At his first Olympic Games at Seoul 1988, Canada’s Mark Tewksbury won a silver medal as a member of the 4x100m medley relay team with Victor Davis, Tom Ponting and Sandy Goss. He finished fifth in 100m backstroke and reached the semifinals of the 200m backstroke. Entering Barcelona 1992, Tewksbury was ranked fourth in the world and had a personal best time in the 100m backstroke of 55.19 seconds. Coming from behind and touching the wall in an Olympic record time of 53.98 seconds, Tewksbury beat American Jeff Rouse by 0.06 seconds for gold, the same margin of victory Rouse had over him a year prior at the 1991 World Championships. It was Canada’s first medal at Barcelona 1992.
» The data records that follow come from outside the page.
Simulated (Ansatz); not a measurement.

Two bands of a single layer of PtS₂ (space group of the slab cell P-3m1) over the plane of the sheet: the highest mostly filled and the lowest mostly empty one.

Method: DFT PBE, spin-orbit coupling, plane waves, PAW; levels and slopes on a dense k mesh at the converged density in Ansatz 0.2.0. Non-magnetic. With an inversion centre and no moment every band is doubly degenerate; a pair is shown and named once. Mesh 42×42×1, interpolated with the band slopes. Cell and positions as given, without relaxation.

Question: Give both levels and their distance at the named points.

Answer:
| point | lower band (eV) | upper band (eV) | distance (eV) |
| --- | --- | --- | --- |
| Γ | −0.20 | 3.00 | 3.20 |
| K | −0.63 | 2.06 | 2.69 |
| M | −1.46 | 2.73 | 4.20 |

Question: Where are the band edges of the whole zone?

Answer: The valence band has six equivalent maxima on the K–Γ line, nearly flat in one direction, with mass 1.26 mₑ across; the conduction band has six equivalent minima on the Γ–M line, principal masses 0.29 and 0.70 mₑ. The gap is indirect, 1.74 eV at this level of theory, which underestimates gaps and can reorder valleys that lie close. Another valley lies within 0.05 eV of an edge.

A four-time Commonwealth Games gold medallist, Tewksbury won back-to-back gold medals in 1986 and 1990 in the 100m backstroke and 4x100m medley relay. He won seven medals at the Pan Pacific Games in 1987 (one gold, two silver), 1989 (one silver, one bronze) and 1991 (two silver). In an international swimming career that spanned eight years, Tewksbury won 21 national titles (11 individual, 10 relays) and set seven world records.

Born in Calgary, Tewksbury’s family moved to Texas when he was young and swimming was a way to escape the Texas heat. Returning to Calgary at age seven, he joined the Cascade Swim Club and starting to train seriously. Like many Canadians of his generation, Tewksbury was inspired by Montréal 1976. He made the national team in 1984 and joined the University of Calgary Dinos swim team while studying. Tewksbury retired from competitive swimming after Barcelona 1992 and pursued a career using his Olympic platform for change.

Tewksbury is recognized for his achievements in sport, public speaking and humanitarianism, becoming a highly sought after motivational speaker. Working with the International Olympic Committee (IOC) as an athlete representative, Tewksbury became a respected trailblazer and prominent advocate for the LGBTQ+ community worldwide after he came out publicly in 1998 as Canada’s first gay Olympian, even addressing the United Nations on the decriminalization of homosexuality. For his active humanitarianism and ethical leadership, Tewksbury was recognized by the University of Western Ontario with an honorary Doctorate of Laws and a honourary degree from the University of Calgary.

Comfortable in front of the camera, Tewksbury served as a broadcast analyst at several Olympic Games, was a regular contributor on CTV’s Canada AM, hosted several television programs, authored several books and appeared on the cover of Time Magazine. In 2012, he was the Chef de Mission of the Canadian Olympic team for the Games in London. Tewksbury won the Lou Marsh Award as the Canadian Athlete of the Year in 1992 and was four times awarded Swimming Canada’s male swimmer of the year. He has been inducted to the Canadian Olympic and Alberta Sports (1993), Canadian Sports (1995), International Swimming (2000), Canada’s Q and LGBT Human Rights (2009) Halls of Fame.